Access to Foreign Law in Civil and Commercial Matters

Joint Conference of the European Commission and Hague Conference on Private International Law, Access to Foreign Law in Civil and Commercial Matters, 15 Feb. 2012.

Recommended that governments should “…make available without cost to users legislation and relevant case law online. Such information should be authoritative, up-to-date, and also include access to law previously in force.” Recommendation 8: “…States should make available without cost to users legislation and relevant case law online. Such information should be authoritative, up-to-date, and also include access to law previously in force.”

Included as an Annex to the report above is a best practices document: Guiding Principles to be Considered in Developing a Future Instrument. These principles were developed during a 19-21 October 2008 meeting convened by the Hague Conference on Private International Law, a 72-member inter-governmental organization that develops multilateral legal instruments Experts attending the session represented the library and information communities, educational institutions, legal information institutes (free access to law movement), legal community, and others. They discussed global co-operation for disseminating digital legal information. The Guiding Principles affirm principles of free access, integrity and authoritativeness, and preservation.

  1. State Parties shall ensure that their legal materials, in particular legislation, court and administrative tribunal decisions and international agreements, are available for free access in an electronic form by any persons, including those in foreign jurisdictions.
  2. State Parties are also encouraged to make available for free access relevant historical materials, including preparatory work and legislation that has been amended or repealed, as well as relevant explanatory materials.
  3. State parties are encouraged to make available authoritative versions of their legal materials provided in electronic form.
  4. State parties are encouraged to take all reasonable measures available to them to ensure that authoritative legal materials can be reproduced or re-used by other bodies with clear indications of their origins and integrity (authoritativeness).
  5. State Parties are encouraged to ensure long-term preservation and accessibility of their legal materials referred to in paragraphs 1 and 2 above.

Open Government Declaration (2011)

The Open Government Declaration is based on principles of open and transparent government in order to “foster a global culture of open government that empowers and delivers for citizens, and advances the ideals of open and participatory 21st century government.” Countries participating in the Open Government Partnership affirm their commitment to increase the availability of information about governmental activities, to support civic participation, to implement the highest standards of professional integrity throughout our administrations, and to Increase access to new technologies for openness and accountability.

Declaration on Free Access to Law (Montreal Declaration)

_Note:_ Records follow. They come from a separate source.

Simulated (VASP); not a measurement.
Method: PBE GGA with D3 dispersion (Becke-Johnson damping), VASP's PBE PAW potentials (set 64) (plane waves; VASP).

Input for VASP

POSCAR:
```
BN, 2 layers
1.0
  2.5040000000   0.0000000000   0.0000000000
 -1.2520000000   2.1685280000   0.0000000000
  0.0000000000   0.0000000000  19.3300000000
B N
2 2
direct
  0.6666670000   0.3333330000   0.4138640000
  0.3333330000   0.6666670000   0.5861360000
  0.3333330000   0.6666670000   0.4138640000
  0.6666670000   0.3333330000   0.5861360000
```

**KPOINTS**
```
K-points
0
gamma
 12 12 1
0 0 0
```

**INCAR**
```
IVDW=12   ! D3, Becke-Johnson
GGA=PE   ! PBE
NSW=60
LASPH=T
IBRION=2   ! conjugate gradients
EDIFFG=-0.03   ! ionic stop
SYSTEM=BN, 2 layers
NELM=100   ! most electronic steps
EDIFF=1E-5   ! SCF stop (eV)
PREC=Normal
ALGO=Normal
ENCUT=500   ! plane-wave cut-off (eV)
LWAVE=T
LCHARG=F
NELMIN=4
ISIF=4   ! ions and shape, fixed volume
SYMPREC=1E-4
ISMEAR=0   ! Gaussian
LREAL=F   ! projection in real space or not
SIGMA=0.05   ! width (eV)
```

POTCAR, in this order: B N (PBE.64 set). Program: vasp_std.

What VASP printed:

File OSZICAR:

The “free access to law” movement is the umbrella designation for a collection of legal information institutes (LIIs) throughout common law countries that have been organized to provide free and open online access to legal information, such as case law, statutes, and regulations. In 2002, the LIIs met in Montreal and jointly issued a Declaration on Free Access to Law, which has subsequently been amended at meetings in Sydney (2003), Paris (2004), Montreal (2007) and Ithaca (2012). The declaration includes the following points:

  • Public legal information from all countries and international institutions is part of the common heritage of humanity.  Maximizing access to this information promotes justice and the rule of law;
  • Public legal information is digital common property and should be accessible to all on a non-profit basis and free of charge;

The Memory of the World in the Digital Age (UNESCO/UBC Vancouver Declaration) (2012)

Participants agreed:

1)  as enshrined in Article 19 of the Universal Declaration on Human Rights, each individual has the right to seek, receive and impart information through any media and regardless of frontiers (article 19). Citizens exercise this right when they access information in digital form. Trustworthiness and integrity of documentary heritage and documentary systems are therefore a prerequisite for the continued exercise of this right;

7) there is a pressing need to establish a roadmap proposing solutions, agreements and policies, that ensure long term access and trustworthy preservation. This roadmap should address issues like open government, open data, open access and electronic government. It should dovetail with national and international priorities and be in full agreement with human rights.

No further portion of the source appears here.